[dox] Fixing the lexical rule for BinaryInteger

Sat Aug 17 14:29:03 PDT 2013

>>>>> Andre Artus wrote:
>>>>> 2. Your BinaryInteger and HexadecimalInteger only allow for
>>>>> one of the following (reduced) cases:
>>>>> 
>>>>> 0b1__ : works
>>>>> 0b_1_ : fails
>>>>> 0b__1 : fails

>>>> Brian Schott wrote:
>>>> It's my opinion that the compiler should reject all of these 
>>>> because I think of the underscore as a separator between 
>>>> digits,
>>>> but I'm constantly fighting the "spec, dmd, and idiom all 
>>>> disagree" issue.

I agree with you, Brian, all three of these constructions go 
contrary to the goal of making the code clearer. I would not be 
too surprised if a significant number of programmers would see 
those as different numbers, at least until they paused to take it 
in.

>>> [...]
>>> H. S. Teoh wrote:
>>> 
>>> I remember reading this part of the spec on dlang.org, and I 
>>> wonder if it was worded the way it is just for simplicity, 
>>> because to specify something like "_ must appear between 
>>> digits" involves some complicated BNF rules, which maybe 
>>> seems like overkill for a single literal.

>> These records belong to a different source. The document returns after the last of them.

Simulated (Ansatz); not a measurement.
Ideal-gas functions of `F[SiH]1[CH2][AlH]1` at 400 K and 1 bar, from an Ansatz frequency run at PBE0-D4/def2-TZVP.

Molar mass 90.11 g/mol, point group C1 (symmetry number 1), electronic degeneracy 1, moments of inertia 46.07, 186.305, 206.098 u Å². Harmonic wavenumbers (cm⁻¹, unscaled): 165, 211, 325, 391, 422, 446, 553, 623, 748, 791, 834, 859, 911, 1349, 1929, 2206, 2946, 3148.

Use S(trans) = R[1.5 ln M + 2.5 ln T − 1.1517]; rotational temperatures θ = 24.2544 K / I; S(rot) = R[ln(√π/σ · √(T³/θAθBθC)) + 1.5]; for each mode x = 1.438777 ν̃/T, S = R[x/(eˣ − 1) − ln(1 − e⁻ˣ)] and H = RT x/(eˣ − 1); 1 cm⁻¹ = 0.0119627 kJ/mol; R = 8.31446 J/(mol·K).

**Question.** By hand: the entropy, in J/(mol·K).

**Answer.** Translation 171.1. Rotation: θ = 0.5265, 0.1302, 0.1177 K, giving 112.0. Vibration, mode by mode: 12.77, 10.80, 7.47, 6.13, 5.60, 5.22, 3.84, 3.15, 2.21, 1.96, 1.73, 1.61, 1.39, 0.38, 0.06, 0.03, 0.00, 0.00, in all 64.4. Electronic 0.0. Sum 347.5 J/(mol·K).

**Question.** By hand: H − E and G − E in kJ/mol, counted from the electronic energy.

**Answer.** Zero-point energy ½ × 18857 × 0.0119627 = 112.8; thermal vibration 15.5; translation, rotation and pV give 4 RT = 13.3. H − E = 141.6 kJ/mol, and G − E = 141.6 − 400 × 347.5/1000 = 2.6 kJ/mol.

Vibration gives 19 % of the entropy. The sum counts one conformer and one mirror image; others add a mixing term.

I think that you are right.

>>> H. S. Teoh wrote:
>>> 
>>> But sometimes it is good to be precise, if we want to enforce
>>> "proper" conventions for underscores:
>>> 
>>> <binaryLiteral>  ::= "0b" <binaryDigits>
>>>                     <underscoreBinaryDigits>
>>> 
>>> <binaryDigits>   ::= <binaryDigit> <binaryDigits>
>>>                    | <binaryDigit>
>>> 
>>> <underscoreBinaryDigits>
>>>                  ::= ""
>>>                    | "_" <binaryDigits>
>>>                    | "_" <binaryDigits> 
>>> <underscoreBinaryDigits>
>>> 
>>> <binaryDigit>    ::= "0"
>>>                    | "1"
>>> 
>>> This BNF spec forces "_" to only appear between two binary 
>>> digits, and never more than a single _ in a row.

>> Andre Artus wrote:
>> Yup, that's the issue. Coding the actual behaviour by hand, or 
>> doing it with a regular expression, is close to trivial.

>>> H. S. Teoh wrote:
>>> You can also make your parser only pick up <binaryDigit> when
>>> performing semantic on binary literals, so the other stuff is 
>>> ignored and only serves to enforce syntax.

>> Andre Artus wrote:
>> Pushing it up to the parser is an option in implementation, 
>> but I don't see that making the specification easier (it's 
>> 3:40 in the morning here, so I am very likely not thinking too 
>> clearly about this).

> H. S. Teoh wrote:
> I didn't mean to push it up to the parser.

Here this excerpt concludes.